These developments raise questions about the overall importance and relevance of reforms focused on transferring revenue between platforms and publishers. Of course, millions of dollars changing hands between platforms and news media outlets is a major story. It is no wonder that the code has generated significant international attention, both from the media and other regulatory agencies. However, other regulatory work emerging from the ACCC’s wider digital platforms inquiry may better target some of the longstanding issues in the news media space.
Old media, new problems
As noted earlier, while lots of policy activity emerged from the inquiry, the code was simply the first reform to be implemented – and one of the more contentious. In addition to introducing the code, the ACCC has completed a review of the state of competition across the online advertising market.
The online advertising inquiry targets one of the longstanding areas of dependence for the news media sector. Many news organizations rely on digital advertising for revenue flow. Google owns products across this supply chain and in some areas has established market dominance. This means that in many cases the news media end up relying on Google products for revenue. The ACCC review sits alongside regulatory inquiries conducted in the UK and the US, which are also looking at Google’s dominance in this sector. Any further regulatory activity, through attempts either to diversify the market or place barriers between Google’s various advertising products, should produce positive outcomes for the news media sector, such as greater transparency and improved competition.
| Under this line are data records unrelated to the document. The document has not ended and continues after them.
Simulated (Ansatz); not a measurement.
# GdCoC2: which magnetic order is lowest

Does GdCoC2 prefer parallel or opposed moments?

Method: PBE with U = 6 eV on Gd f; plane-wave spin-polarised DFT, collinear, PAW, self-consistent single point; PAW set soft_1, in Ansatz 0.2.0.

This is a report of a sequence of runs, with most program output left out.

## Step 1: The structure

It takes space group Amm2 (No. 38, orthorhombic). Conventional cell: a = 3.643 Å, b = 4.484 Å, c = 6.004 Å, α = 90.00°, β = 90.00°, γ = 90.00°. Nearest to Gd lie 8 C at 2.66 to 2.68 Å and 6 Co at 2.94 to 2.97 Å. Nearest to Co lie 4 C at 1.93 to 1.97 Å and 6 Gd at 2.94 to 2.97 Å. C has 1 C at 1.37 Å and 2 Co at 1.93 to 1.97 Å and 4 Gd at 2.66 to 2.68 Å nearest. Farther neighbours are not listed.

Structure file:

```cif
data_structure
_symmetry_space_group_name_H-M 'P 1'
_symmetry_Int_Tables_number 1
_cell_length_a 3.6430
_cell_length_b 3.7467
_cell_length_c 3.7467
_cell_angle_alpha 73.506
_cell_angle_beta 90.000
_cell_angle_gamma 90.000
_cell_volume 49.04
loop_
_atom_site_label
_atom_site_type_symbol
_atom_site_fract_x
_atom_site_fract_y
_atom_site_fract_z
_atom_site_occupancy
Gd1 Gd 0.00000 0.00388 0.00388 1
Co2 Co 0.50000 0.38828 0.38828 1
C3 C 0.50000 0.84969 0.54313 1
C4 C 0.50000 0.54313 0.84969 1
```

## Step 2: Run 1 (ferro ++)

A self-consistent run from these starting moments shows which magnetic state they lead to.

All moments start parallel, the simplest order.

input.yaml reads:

Large news media organizations are not waiting for these inquiries to lead to reform. Instead, they are working to reduce their exposure to platforms by building subscription revenue streams and rolling out their own advertising platforms. The latter involves an intensification of data collection efforts to be able to sell audiences to advertisers. These market developments could see news media organizations align with platforms on policy activities. For example, the Office of the Australian Information Commissioner is in the process of reviewing Australia’s outdated privacy laws. Strategic activity across the news sector may well clash with any reforms to privacy legislation that the Australian government may choose to pursue.
Another major platform-oriented reform during this period also presents a possible regulatory threat for the news sector. DIGI, the not-for-profit industry association for digital platforms in Australia, developed and introduced a code of practice for disinformation and misinformation. While platforms were the original targets of the misinformation and disinformation code, there are discussions about potentially including news media in a revised code. While freedom of expression will still be protected, editors and journalists may be concerned about being included.
The implementation of the NMBC marked the first time that a country managed to break the deadlock between news publishers and digital platforms and secure platform revenue for the news media sector. That being said, it is unclear whether these reforms translate into meaningful public-interest outcomes. In addition, the reform has overshadowed a significant amount of adjacent reform activity occurring in Australia. It may be too simplistic to focus on the code, which places platforms on one side and news media on the other. Recent developments in the news media sector suggest that both sides may start to share concerns about other policy areas as they continue to invest in data and personalization and struggle with how best to handle the problem of misinformation.